Running Jobs on CSD3

SLURM is an open source workload management and job scheduling system. Research Computing clusters adopted SLURM in February 2014, but previously used Torque, Maui/Moab and Gold (referred to in the following simply as “PBS”) for the same purpose. Please note that there are several commands available in SLURM with the same names as in PBS (e.g. showq, qstat, qsub, qdel, qrerun) intended for backwards compatibility, but in general we would recommend using the native SLURM commands, as described below.

If you have any questions on how to run jobs on CSD3 do not hesitate to contact the support desk.

Accounting Commands

The following commands are wrappers around the underlying SLURM commands sacct and sreport which are much more powerful.

Note that project names in SLURM are not case sensitive.

What resources do I have available to me?

This is the first question to settle before submitting jobs to CSD3. Use the command

mybalance

to show your projects, your current usages and the remaining balances in compute unit hours.

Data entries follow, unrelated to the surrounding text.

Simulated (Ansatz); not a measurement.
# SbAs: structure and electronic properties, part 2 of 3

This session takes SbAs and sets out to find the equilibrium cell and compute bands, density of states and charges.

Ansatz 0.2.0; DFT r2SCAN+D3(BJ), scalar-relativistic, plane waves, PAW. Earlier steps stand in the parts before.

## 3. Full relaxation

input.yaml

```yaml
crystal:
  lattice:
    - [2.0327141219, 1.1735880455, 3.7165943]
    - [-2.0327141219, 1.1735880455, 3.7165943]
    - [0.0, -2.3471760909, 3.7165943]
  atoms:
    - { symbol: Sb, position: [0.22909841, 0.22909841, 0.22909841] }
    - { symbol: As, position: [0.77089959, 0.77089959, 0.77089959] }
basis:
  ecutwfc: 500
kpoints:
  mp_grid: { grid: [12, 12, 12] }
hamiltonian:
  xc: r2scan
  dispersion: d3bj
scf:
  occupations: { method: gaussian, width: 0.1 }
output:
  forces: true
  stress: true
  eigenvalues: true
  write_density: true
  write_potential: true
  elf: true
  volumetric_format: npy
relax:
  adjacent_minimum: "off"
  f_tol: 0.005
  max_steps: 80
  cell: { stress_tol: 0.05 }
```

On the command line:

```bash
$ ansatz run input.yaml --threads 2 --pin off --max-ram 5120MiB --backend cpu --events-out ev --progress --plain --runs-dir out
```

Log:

On CSD3 we are using natural compute units for each component of the facility:

  • on Peta4-Skylake we are allocating and reporting in CPU core hours
  • on Peta4-KNL we are allocating and reporting in KNL node hours
  • on Wilkes2-GPU we are allocating and reporting in GPU hours.

We have adopted the convention that projects containing Peta4-Skylake CPU hours will end in -CPU, while those holding GPU hours for Wilkes2-GPU end in -GPU, and projects containing Peta4-KNL node hours end in -KNL.

The projects listed by mybalance are the projects you may specify in SLURM submissions either through

#SBATCH -A project

in the job submission script or equivalently on the command line with

sbatch -A project ...

Where -CPU projects should be used for Peta4-Skylake jobs, -KNL projects for Peta4-KNL and -GPU projects for Wilkes2. See the Submitting jobs section for details on submitting to each cluster.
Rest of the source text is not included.